Hi Nicholas,
Over the years I've found that many repro Steel Rammers made for 18th century through UnCivil War Period guns have soft soldered buttons or tips. The reason I know this is because when the tips came loose or off, I used low temp silver solder to join them permanently. It is possible the rod you have was made this way as well. I would clamp the rod in a vise, leaving maybe six inches of the forward part sticking out, and heating it with a propane torch to test it. As you heat it, use a pair of smooth jawed or padded pliers to grab it close to the button/tip and pull on it to see if it comes loose. If so and if there is a hole in the button/tip as there usually is, I would just cut the long rod piece off at the length I wanted AND MAKE SURE YOU ADD enough length to go into the hole in the tip/button. I would then hand file that additional length that goes into the tip to the required diameter to go into the button/tip. Then low temp silver solder the two pieces together. .

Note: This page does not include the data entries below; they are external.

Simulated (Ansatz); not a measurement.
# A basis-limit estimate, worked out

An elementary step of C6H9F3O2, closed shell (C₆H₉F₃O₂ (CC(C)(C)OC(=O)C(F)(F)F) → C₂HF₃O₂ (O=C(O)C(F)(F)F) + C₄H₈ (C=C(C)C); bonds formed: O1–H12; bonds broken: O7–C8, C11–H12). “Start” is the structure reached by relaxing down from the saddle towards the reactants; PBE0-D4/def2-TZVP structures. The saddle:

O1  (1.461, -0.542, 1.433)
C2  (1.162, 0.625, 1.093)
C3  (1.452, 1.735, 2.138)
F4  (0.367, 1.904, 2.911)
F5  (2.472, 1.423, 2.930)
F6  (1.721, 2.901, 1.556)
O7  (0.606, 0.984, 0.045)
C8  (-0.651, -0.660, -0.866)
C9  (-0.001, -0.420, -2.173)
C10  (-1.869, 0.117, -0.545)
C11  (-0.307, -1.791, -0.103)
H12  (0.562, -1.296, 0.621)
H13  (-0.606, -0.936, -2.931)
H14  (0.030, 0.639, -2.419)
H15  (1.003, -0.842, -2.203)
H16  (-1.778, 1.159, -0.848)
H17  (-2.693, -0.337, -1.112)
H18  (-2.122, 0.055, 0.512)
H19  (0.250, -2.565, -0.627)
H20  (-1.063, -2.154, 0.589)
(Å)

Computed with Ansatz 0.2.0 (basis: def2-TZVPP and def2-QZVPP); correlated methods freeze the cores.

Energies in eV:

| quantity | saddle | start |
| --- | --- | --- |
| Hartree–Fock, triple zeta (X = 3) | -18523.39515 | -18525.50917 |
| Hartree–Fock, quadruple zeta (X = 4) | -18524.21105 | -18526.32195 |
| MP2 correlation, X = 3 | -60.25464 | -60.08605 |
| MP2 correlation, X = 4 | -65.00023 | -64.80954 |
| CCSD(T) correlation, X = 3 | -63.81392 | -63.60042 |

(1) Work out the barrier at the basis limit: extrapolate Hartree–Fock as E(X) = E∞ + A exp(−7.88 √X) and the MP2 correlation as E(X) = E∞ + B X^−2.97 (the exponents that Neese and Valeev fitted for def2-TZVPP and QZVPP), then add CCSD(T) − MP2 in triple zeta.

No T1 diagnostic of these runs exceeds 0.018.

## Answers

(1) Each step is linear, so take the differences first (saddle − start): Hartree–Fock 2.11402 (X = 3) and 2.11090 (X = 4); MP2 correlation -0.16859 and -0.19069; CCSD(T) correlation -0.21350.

I have found attempting to just cut off a part of the rammer from the front and thread one end and drilling and tapping a hole in the other end, then turning them on an engine lathe to turn/drill/tap as necessary - to be pretty risky, even when running the lathe as slow as possible. You have to use a steady rest on the long part of the rod and you have to stuff rags around the rod where it comes out the back end of the hollow spindle at the rear of the headstock. It is by far much preferable if there is not much of the rammer that sticks out of the rear of the hollow spindle. Even a far better machinist than I am, could screw it up rather easily, if he/she is not used to doing this kind of work.
While a good welder can easily weld two cut pieces together, the problem is holding the rod and tip/button in alignment so the welder can do the job.
Actually if all you have to do is shorten the Rammer and the diameter of the rod is not a problem to go through the pipes or into the rammer hole in the stock, there is an easier way to do it. I would just cut off the end with the threads for the worm/ball screw. Then hand file that end to a diameter where you can tap it for a worm/ball screw.